Rothesay to Ardrossan
Distance: 19.31 miles
Average speed: 9.9 mph
Total distance: 585.27 miles
Maximum speed: 28.9 mph
We enjoyed our final evening in Rothesay, we strolled along the waterside down to the ‘Waterfront’ restaurant as recommended by our friendly hosts, feeling much revived after a long bath. It was a great meal, and we even managed whisky, Jura Origin, light and refreshing, lightly peated. Not especially local, but there’s no distillery on Bute.
Lots of rain overnight, and even a thunderstorm, but by the time we surfaced it had all passed over. We had only to cycle nineteen miles today after taking the ferry to Wemyss (pronounced Weems), back down to Ardrossan where we began two weeks ago. So we applied all the usual cycling unguents and creamyss, and stuffed everything into the panniers for the last time. Slightly bursting at the seamyss after a big breakfast, we set off in the direction of the harbour, accompanied by the screamyss of the seagulls. [OK, enough now, you are taking this to extremyss. Ed]

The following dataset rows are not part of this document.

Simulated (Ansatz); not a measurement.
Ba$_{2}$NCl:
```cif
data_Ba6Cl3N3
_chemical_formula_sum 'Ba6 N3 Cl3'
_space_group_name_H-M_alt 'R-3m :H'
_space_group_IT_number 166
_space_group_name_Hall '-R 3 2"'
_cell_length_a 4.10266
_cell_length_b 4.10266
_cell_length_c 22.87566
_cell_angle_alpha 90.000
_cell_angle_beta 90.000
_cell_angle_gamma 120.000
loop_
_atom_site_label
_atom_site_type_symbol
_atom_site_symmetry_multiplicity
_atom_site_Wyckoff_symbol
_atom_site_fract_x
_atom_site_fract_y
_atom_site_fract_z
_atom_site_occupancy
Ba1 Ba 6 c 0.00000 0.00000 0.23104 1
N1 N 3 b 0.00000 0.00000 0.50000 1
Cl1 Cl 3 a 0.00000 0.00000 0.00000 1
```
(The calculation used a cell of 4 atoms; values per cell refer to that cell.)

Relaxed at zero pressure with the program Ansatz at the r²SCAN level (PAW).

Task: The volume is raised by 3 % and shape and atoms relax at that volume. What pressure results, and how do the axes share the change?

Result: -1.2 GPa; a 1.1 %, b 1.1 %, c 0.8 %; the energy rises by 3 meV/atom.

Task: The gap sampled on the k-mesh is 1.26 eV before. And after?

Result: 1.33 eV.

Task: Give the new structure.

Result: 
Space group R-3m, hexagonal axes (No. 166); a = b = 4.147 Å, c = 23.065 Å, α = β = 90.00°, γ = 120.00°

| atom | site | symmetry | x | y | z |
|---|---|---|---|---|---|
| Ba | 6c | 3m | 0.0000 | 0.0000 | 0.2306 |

We’d spotted a few back roads we could take to avoid the busy A78 towards Ardrossan, and it was a lovely route, quite up and down, but very quiet and good views of the water. It turned out that our back roads route was known as the Argyll Coastal Path, and was quite well sign-posted. In fact at one point there was a rather wonderful set of signs showing the junction between ‘the High road’ and ‘the Low road’ to Largs – no, really! Of course on a tandem it’s not really possibly that ‘you take the high road while I take the low road’, unless we reduce it to two unicycles, so we opted for the high road and pushed on.
After Largs we found a cycle path, in a wooded area beside the road, and later a fully metalled track for cyclists and pedestrians, and before long we were pulling into the harbour area in Ardrossan. A quick check with the car-park attendant confirmed that we were going to have to nip back to Asda to get some cash, as they didn’t take cards and the Captain had been carefully spending up all his Scottish bank notes. They are perfectly legal tender in England, but it’s surprising how often they will be refused when you try to pay for something with one.
So we cycled back to Asda and got exactly the right amount of Scottish money (!), then back at the car we broke down the tandem into its constituent parts, put it in the boot, paid the man with the Asda cash, and left.
It had been a great trip, lots of incredible scenery, especially Glencoe in the sunshine.
And not a single visit from the puncture fairy. Remarkable.